WPP, the Largest Global Advertising Group, Settles FCPA Charges with SEC for $19.2 Million (Part I of III)
After a long hiatus, the SEC announced a settlement with WPP plc, the world’s largest advertising group, for FCPA violations in India, China, Brazil and Peru for $19.2 million. The SEC’s resolution charges WPP with violations of the anti-bribery, books and records and internal accounting controls provisions of the FCPA.
The Justice Department’s investigation of WPP appears to be ongoing.
WPP has dual headquarters, in London and New York City, and operates through a large network of subsidiary agencies in numerous international locations, referred to as “Networks.” In a number of cases, WPP acquired small, localized agencies in high-risk markets, such as India, China and South America that were previously owned by the local agencies’ founders. WPP’s shares (ADRs) are registered with the SEC and traded on the New York Stock Exchange.

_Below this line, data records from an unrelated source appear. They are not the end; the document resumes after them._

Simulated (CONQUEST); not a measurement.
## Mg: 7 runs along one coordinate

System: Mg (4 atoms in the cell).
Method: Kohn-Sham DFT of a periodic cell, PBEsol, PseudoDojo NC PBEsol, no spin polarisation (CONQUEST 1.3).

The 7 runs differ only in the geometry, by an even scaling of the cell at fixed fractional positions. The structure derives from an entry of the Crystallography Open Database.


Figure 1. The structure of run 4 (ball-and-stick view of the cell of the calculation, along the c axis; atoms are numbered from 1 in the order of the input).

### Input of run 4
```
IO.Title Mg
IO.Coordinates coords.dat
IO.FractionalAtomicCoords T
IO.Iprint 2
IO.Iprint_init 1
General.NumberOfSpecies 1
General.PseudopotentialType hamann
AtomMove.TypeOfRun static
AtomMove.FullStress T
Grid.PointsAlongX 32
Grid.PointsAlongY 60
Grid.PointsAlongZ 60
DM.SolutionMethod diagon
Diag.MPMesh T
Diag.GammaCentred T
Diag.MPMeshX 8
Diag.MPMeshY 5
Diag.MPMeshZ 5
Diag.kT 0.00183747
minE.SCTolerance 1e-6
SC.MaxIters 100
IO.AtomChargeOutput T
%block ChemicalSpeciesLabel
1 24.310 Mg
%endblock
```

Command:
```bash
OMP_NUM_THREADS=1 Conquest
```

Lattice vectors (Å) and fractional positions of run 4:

WPP implemented an aggressive growth strategy that included acquiring a number of local agencies to build a global network of advertising capabilities, including emerging markets. In executing this aggressive growth strategy, WPP failed to ensure that its accounting controls and compliance policies were appropriately expanded to mitigate expansion of its business in these high-risk markets. Instead, as detailed in the factual statement, WPP deferred to the local CEO and founders of the acquired entities to exercise autonomy and influence over the local operations.
WPP founder Martin Sorrell was the CEP during much of the bribery conduct and aggressive acquisition activity. WPP operates in over 100 countries and currently owns or controls 2,241 companies.
In a number of cases, WPP established financial incentives for the local agency former CEOs to hit certain revenue targets in order to receive deferred payments under the acquisition agreements.
As a result, WPP failed to respond to repeated warnings of corruption or control failures at these subsidiaries. Even after receiving multiple complaints about ongoing bribery schemes, WPP failed to respond by ensuring proper investigations were conducted to determine whether the allegations raised in the complaints were true. In one stark example, WPP’s India subsidiary continued to bribe local government officials to secure government contracts despite the fact that WPP had received seven separate anonymous complaints reporting the bribery conduct.
As outlined in the SEC’s Administrative Order, WPP engaged in several bribery schemes involving subsidiaries in India, China, Brazil and Peru. These schemes will be described in greater detail in Parts II and III of this posting.
In India, WPP’s Indian subsidiary paid millions of dollars in bribes through intermediaries to Indian officials to secure government business. In China, WPP’s subsidiary paid a vendor to secure a favorable tax finding, resulting in significant tax savings to WPP’s subsidiary. In Brazil, WPP’s subsidiary made improper payments to alleged vendors to secure government contracts. And, finally, WPP’s Peruvian subsidiary acted as an intermediary for a local construction company to funnel bribes to fund a political campaign for the Mayor of Lima, Peru.
Under the SEC’s Order, WPP agreed to pay disgorgement of $10,114,424.86 plus prejudgment interest of $1,110,234.68 and a civil money penalty in the amount of $8,000,000.
In resolving the enforcement action, the SEC credited WPP’s cooperation and remediation. WPP’s cooperation included sharing facts developed in the course of its own internal investigations and forensic accounting reviews, translating key documents, and making current and former employees located abroad available for interviews.
WPP’s remediation included (i) terminating senior executives and other employees involved in the misconduct and separating from employees with supervisory responsibilities over the misconduct; (ii) strengthening and expanding its global compliance, internal investigations, risk and controls functions, including the creation of 36 new positions globally; (iii) enhancing its internal audit function; (iv) creating Network risk committees to prevent, detect, and remediate corruption risk; (v) conducting global, annual compliance risk assessments; (vi) conducting proactive reviews of remaining entities in Brazil, China, and India; (vii) streamlining businesses and back-office functions, including the merger of local networks into a smaller number; (viii) enhancing the procedures for engagement of third parties; and (ix) enhancing training provided to employees regarding anti-corruption, controls, and compliance issues.